The choice also depends on how much risk you are willing to take on your money. If you are in your 20s or 30s, you may want to risk your savings in equity schemes because they offer high returns in the long term. If not, you have safer options such as NPS, savings plans, FD, etc.
Another option would be to split the Rs. 20 lakhs for monthly income into a mix of high and low-risk investments. If you are already in your 50s, you have the option to invest in short-term funds that offer more conservative and safer returns.
There are several ways to invest Rs 20 lakhs for a monthly income.
You can invest the lump sum in mutual funds for however long you wish to stay invested. You can withdraw a sum monthly from the accumulated fund value to serve as monthly income.
You can invest the 20 lakhs in a pension plan. Based on the type of annuity option chosen by you, you will start receiving monthly income when you hit retirement age.
You can invest the sum in traditional savings plans that offer guaranteed income along with life cover.

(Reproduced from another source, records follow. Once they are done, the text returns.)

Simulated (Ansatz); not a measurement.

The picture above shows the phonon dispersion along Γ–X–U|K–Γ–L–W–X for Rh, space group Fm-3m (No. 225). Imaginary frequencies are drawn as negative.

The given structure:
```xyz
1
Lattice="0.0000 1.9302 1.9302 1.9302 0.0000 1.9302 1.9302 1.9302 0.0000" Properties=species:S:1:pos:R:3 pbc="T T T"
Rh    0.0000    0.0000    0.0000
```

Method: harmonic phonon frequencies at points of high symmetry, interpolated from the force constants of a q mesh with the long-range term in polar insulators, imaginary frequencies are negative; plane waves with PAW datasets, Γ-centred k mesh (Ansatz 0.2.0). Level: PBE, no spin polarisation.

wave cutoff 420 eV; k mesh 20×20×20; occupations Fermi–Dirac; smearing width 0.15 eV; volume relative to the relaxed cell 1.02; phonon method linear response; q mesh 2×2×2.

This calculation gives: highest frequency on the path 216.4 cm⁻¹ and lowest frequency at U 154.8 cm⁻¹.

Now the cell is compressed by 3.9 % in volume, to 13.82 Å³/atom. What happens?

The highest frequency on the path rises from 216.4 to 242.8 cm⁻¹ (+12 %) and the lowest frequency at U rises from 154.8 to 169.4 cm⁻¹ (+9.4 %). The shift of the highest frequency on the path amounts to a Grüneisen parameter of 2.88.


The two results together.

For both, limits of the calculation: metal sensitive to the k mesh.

Another option would be to park the money in a fixed deposit. When the account matures, you can use it to create a source of income for yourself and the family.
ULIPs or unit-linked insurance plans can also give you high returns based on market performance. You can choose the receive the fund value in monthly installments at the time of maturity.
Let’s look at each of these options in more detail.
You can invest the whole of Rs. 20 lakhs in a lump sum in mutual funds. The amount will keep earning returns based on the market performance of the fund. The accumulated corpus can be used to create a monthly source of income or add to the ongoing income. However, note that if the fund does not perform well, you stand a chance to lose money.
To reduce the risk, you could diversify your investment by investing the 20 lakhs in a mix of low-risk debt funds and high-risk equity funds. This way you can ensure that you keep earning returns even if one of the funds is not performing well.
For your benefit, let’s consider an example. Say that you invested a lump sum of Rs. 20 Lakhs in a mutual fund and continue to remain invested for 15 years. Assuming a return of 11.25%, you will have gained an additional wealth of Rs. 78.9 Lakhs, taking the total fund value to Rs. 98.9 Lakhs.
ULIPs also participate in market-linked funds, however, come with the additional benefit of insurance protection. If you invest Rs. 20 lakhs for monthly income in a ULIP, the money will be used towards a life cover and the remaining will be invested in money market instruments. The life cover gives your dependents financial backing following your unfortunate demise. The investment component will help you maximize your savings.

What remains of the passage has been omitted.